Service industries account for 68 percent of U.S. GDP and four out of five U.S. jobs. This dynamic services economy generates the largest services trade in the world, with exports exceeding $500 billion dollars in 2008 and a trade surplus exceeding $160 billion. Services supplied abroad by U.S. affiliates accounted for another $806 billion in revenue in 2006 (latest available data).

Whether it is telecommunications, financial services, computer services, retail distribution, environmental services, audiovisual services, express delivery, or any other services sector, services trade is interconnecting our world, lowering costs for consumers and businesses, enhancing competition and innovation, improving choice and quality, attracting investment, diffusing knowledge and technology, and allowing for the efficient allocation of resources.

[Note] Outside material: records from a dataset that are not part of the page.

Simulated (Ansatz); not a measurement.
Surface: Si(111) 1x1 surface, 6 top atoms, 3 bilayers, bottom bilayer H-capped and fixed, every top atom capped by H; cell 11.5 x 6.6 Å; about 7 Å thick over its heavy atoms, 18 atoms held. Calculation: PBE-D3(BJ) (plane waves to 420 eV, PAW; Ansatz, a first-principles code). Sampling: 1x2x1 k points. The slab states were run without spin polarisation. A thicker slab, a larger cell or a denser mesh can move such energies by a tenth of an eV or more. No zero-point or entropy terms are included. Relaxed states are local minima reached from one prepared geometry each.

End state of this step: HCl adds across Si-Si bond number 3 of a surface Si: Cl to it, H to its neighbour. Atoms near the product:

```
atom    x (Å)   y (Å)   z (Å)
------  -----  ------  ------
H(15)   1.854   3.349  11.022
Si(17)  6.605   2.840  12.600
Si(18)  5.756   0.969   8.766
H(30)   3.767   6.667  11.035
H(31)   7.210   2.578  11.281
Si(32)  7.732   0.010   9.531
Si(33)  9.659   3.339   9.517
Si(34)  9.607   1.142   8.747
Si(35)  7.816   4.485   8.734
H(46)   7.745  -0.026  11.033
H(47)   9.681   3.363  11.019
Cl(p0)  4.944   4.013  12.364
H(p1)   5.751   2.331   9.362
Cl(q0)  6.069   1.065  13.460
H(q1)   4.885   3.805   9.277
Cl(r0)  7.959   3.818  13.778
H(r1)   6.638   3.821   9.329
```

Although services are not subject to tariffs, barriers to services trade such as nationality requirements and restrictions on investing generally exceed those for goods. Lowering services barriers will provide a significant payoff for the U.S. and world economy.

Developing countries, which tend to maintain relatively high services trade barriers, have increasingly come to view services liberalization as a key development strategy that will not only help modernize their services infrastructure, but also help unlock the potential of their manufacturing and agricultural sectors.

In its trade negotiations, the United States looks to promote open and transparent trade in services, and to let its world class service providers compete on a level playing field.